RDBMS – expensive, structured, fast, interactive, has standards, transactional.
Hadoop – affordable, unstructured, scalable, resilient. Solves both storage and processing.

Hive and Hadoop at Facebook
Facebook got 200GB of data each day as of March 2008. Thats a lot of data to manage. Facebook philosophy is that more insights can be achieved from running simpler algorithms on more data.

Why Hadoop? Cost of storage. Limitations of data-analysis systems. Many systems have limited scalability. And they were closed and propitiatory.

Why not map-reduce? Not many developers have experience with it. Needed well known schemas and structure.

Hive was built on top of Hadoop to solve these problems. It saves metadata and adds SQL. Also allows integrating with other systems. Hive has tables, which have partitions which hold buckets. Buckets are used for sampling. Hive is very extensible. You can have user defined functions, types, objects, etc.

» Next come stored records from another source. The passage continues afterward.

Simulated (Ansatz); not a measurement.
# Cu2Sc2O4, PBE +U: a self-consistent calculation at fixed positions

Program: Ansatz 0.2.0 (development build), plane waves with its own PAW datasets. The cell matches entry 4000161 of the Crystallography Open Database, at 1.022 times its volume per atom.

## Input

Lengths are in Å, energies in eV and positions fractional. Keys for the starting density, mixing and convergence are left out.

Hive does optimizations – join order, different processing for skewed data. The optimizer is rule based and uses hints. It also does some kind of dynamic sampling. You can look at the explain plans for the jobs and use that for tuning. Hive uses columnar compression.

Hive support integrations with JDBC, ODBC and Thrift.

It lacks resource management and needs monitoring to catch and kill “bad” jobs.

Concurrency wise, the idea is that you insert data, “publish” it and from the moment it is published everyone else can see it – but it cannot be modified or deleted. This means no read/write contention.